Wednesday, 28 August 2013

unblock-us and DynDNS

My new ISP (Vodafone) provided me a new router (a Huawei HG658c) with their own firmware on it.  They also don't guarantee me a static IP address.  Unblockus says you can handle this with a DynDNS account.

 However, my router does not seem to be able to correctly update DynDNS, and even if it did I'm not entirely convinced that these magical "IP update" packets would get picked up by the good folks at Unblockus.  I've solved the DynDNS issue by installing and configuring ddclient, but Unblockus explicitly don't update your IP address when done by software DynDNS clients.

With a little bit of googling around and finding some decent partial solutions, I've devised what seems to be a pretty straight-forward shell-scripting mechanism that will keep track of your public IP address (it does assume you have only one public IP address) and if it changes will log you back in at unblock-us.com.  This script is also cron-able, should you so desire.  It should work on any Unix (Linux, OSX) with wget installed.

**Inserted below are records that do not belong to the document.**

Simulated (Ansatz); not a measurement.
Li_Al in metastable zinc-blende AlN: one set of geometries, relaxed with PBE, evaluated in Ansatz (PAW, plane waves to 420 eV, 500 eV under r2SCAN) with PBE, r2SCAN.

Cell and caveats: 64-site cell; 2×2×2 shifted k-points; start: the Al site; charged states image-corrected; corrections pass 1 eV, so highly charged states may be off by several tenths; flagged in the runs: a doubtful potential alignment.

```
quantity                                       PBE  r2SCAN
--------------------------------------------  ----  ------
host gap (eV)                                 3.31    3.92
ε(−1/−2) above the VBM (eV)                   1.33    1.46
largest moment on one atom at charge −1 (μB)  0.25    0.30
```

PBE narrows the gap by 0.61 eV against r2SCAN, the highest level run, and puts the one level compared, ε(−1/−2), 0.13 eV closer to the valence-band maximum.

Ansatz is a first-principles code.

Also, this can entirely avoid a DynDNS account if all the more you want it for is to update Unblockus.  If you don't have a Linux machine, let me suggest getting a RaspberryPi and sticking that onto your network!

#!/bin/bash

usage() {
  echo "usage: $(basename $0) -u unblock-us_userid -p unblock-us_password"
  exit 1
}

unblock_user=""
unblock_pass=""
while getopts "u:p:" name; do
 case $name in
      u) unblock_user="$OPTARG" ;;
      p) unblock_pass="$OPTARG" ;;
 esac
done

if [ -z "$unblock_user" -o -z "$unblock_pass" ]; then
  usage
fi

lastIP_file=lastip.public
log_file=updater.log
ipechoURL="http://ipecho.net/plain"
unblockURL="https://api.unblock-us.com/login?${unblock_user}:${unblock_pass}"

cd $(dirname $0)

echo "Updating at $(date)" >> $log_file

if [ ! -f $lastIP_file ]; then
  touch $lastIP_file
fi
lastIP=$(cat $lastIP_file)
if [ -z "$lastIP" ]; then
  lastIP=0.0.0.0
fi

currentIP=$(wget -qO- $ipechoURL)
if [ ! -z "$currentIP" ]; then
  ping -q -c 1 $currentIP >/dev/null 2>&1
  if [ $? -ne 0 ]; then
    echo "ping of currentIP=[${currentIP}] obtained from $ipechoURL was unsuccessful" >> $log_file
    exit 1
  fi
else
  echo "Empty IP address from $ipechoURL" >> $log_file
  exit 1
fi

if [ "$lastIP" != "$currentIP" ]; then
  echo "IP has changed from $lastIP to $currentIP" >> $log_file
  echo $currentIP > $lastIP_file
  rm -f unblock.out
  wget -qO- $unblockURL > unblock.out
  if [ ! -f unblock.out -o "$(cat unblock.out)" != "active" ]; then
    echo "Output from $unblockURL is not as expected, may not be logged in. Content follows:" >> $log_file
    cat unblock.out >> $log_file
    exit 1
  fi 
else
  echo "IP unchanged" >> $log_file
fi

2 comments:

  1. Complete newbie question probably but I've copied and pasted your script into the OS X (10.10.3) Script Editor but when I hit play it reports a syntax error at the first }

    What am I doing wrong?

    ReplyDelete
  2. You can't use Bash scripts in OSX Kieran Hogan.